Asia Pacific Security Market Grew 28.3 Percent in 2008
Security has been and still is a problem for computer users both for the corporate and personal users. Threats like malwares and trojans are still in the wild waiting for their next prey. Data loss to corporate users is one big problem that may hinder their operations as well. So how aware and prepared are we in as far as security is concerned?
According to Gartner, Inc, the Asia Pacific security market grew at a solid rate of 28.3 percent in 2008, down from 36 percent in 2007. Despite a slower growth rate, the results show that the security market did not suffer a significant impact from the economic downturn.
Data security and privacy, along with the need to protect IT infrastructure from the ever increasing rise in sophisticated and targeted attacks in Asia Pacific, were among the key drivers fueling the growth of IT security software spending. For organizations operating in mature markets such as Australia, Singapore and Hong Kong, compliance was a major driver.
The secure Web gateway (SWG), security information event management (SIEM) and e-mail security market segments demonstrated the highest growth at 48 percent, 31.1 percent and 29.4 percent, respectively. Consumer security and enterprise endpoint protection remained the two largest sub-segments of the Asia Pacific security market in 2008, totaling US$1.08 billion.
In 2008, the largest security markets in Asia Pacific were (in order) China, Australia and South Korea. Achieving over 30 percent growth, the most dynamic countries were China, Indonesia and Vietnam.
As the biggest security market in Asia Pacific, China had the fastest growth of 39.4 per cent. Cheung attributed this to the high growth of local security players, such as Rising and Kingsoft, the heavy spending on Olympic Games in 2008 and the rapid increase in foreign investments. Other drivers included the modernization of IT infrastructure and domestic demand in the country.
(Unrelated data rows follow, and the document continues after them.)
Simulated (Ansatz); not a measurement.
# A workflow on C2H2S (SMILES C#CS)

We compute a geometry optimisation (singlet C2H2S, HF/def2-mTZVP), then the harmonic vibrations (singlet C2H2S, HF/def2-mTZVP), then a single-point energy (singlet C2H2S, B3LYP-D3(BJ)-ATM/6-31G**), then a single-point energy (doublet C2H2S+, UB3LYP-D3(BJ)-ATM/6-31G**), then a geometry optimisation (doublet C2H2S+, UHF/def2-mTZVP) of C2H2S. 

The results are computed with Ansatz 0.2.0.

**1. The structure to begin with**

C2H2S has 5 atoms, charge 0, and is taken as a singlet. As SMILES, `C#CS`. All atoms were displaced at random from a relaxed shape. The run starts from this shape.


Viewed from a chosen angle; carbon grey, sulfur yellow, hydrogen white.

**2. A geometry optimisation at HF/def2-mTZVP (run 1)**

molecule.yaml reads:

The top five vendors held nearly half of the market at 47.8 percent. The combined top five vendors’ market share is gradually falling in favour of smaller players, a sign that security remains a dynamic market where smaller players, new entrants and specialist vendors rise to become an effective challenge to the established leaders.
Symantec continued to be the market leader, accounting for 22 percent of security software revenue in Asia Pacific in 2008. However, the company’s market share was down from 2007 when it accounted for 22.8 per cent of the market. TrendMicro is in second for 10.3 percent. McAfee came in third with 7.3 percent but it experienced the strongest growth rate among the top five vendors, as its revenue increased 30.1 percent in 2008. EMC came in fourth with 6,2 percent, followed by IBM with 5.2 percent.
Emerging markets in Asia Pacific are expected to provide the highest growth opportunities over the coming years, although the more mature markets are expected to provide sustainable levels of investment.
Purchasing attitudes point to an increase in popularity in security products delivered as software as a service (SaaS) or as an appliance, particularly for certain technologies such as e-mail security and SWG.
Estimates for 2009 predict that security will produce good growth levels, although the full impact of the global economic recession will result in a decrease in spending and the fall of growth rates to around half the levels achieved in 2008.